Getting angry may or may not be a mistake, but sometimes you need to get MAD.
MAD, in this case, stands for Mutually Agreed Dispute Settlement Procedure. (It ought to be MADSP, I guess, but it’s hard to say that without spitting on the person you’re talking to.)
It’s an agreement between sides during collective bargaining, which the University faculty is currently conducting with the University administration.
A MAD agreement does a few things, but maybe the most important is that it sets a mutually acceptable deadline by which a contract will be negotiated.
BGSU-FA, the faculty union here at the University, has been seeking a MAD agreement with the University since last summer, and the sides finally came to terms in December and agreed to negotiate a contract by July 12 of this year. (http://bgsu-fa.org/wp/2012/contract-mad/)
A lot of this negotiation will be about money matters, of course (wages, workloads, benefits), the stuff employers and unions always fight about – I mean, the stuff they politely come to agreement about. But there’s more to it than money.
Anyone who’s been here a while can tell you that the University has been through some weird times recently.
Last year was a pretty wild roller coaster, when the faculty voted to form a union and then Governor John Kasich and his merry band of pranksters in Columbus passed a law (over objections from Republicans and Democrats alike) that destroyed the bargaining rights of firefighters, teachers, and cops.
Some of the most restrictive language in the bill, the so-called Yeshiva language, was actually suggested to the legislature by members of the previous University administration. (http://www.toledoblade.com/Politics/2011/09/22/BGSU-officials-linked-to-role-in-S-B-5-draft.print)

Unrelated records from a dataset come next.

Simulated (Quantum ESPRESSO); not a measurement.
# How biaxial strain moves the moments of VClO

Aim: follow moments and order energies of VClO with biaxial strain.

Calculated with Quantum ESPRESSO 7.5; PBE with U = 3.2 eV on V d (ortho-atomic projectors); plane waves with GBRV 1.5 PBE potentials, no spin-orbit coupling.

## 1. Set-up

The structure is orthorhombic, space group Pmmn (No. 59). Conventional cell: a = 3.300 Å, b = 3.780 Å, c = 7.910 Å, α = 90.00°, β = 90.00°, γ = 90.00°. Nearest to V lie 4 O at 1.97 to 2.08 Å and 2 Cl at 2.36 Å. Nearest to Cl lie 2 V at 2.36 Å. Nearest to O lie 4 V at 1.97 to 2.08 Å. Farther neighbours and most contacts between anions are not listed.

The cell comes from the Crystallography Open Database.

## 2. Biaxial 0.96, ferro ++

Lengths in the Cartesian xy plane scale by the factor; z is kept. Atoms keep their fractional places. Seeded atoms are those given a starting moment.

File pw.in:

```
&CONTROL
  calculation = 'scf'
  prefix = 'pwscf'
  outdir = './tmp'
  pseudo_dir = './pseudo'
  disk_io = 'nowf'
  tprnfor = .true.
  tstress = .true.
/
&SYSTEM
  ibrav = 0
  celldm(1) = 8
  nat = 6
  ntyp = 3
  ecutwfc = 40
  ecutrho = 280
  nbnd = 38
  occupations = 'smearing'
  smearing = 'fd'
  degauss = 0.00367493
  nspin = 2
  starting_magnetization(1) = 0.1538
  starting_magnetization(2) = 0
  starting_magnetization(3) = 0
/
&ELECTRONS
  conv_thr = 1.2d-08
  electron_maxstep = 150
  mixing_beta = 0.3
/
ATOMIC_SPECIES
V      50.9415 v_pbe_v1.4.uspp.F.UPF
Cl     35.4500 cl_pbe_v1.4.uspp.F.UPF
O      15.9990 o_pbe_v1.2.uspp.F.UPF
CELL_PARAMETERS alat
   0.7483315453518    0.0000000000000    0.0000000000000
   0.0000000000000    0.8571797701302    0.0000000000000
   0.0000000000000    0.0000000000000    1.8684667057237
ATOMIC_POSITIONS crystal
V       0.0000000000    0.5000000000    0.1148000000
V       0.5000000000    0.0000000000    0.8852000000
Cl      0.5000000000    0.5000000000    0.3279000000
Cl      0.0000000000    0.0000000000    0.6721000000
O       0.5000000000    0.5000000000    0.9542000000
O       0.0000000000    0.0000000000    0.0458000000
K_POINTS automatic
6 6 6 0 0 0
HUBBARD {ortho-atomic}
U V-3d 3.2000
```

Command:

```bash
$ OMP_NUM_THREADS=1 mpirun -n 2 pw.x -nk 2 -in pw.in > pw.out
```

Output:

Ohio voters then took these newspaper reports, rolled them up, and smacked the legislature’s nose with them, voting to repeal the right-killing bill by dramatic margins. (http://www.toledoblade.com/Politics/2011/11/08/Issue-2.html) That’s how we got here, but the current question is how we go forward.
We have a new administration at the University, a bargaining process that’s endorsed by a solid majority of Ohio voters, and a fresh opportunity to talk about the stuff that matters to us.
It’s time to ask ourselves and each other what kind of university we want, not just what we can afford. How can we build a better University?
If the MAD helps us agree on an answer to that crucial question, getting MAD will be the opposite of getting angry.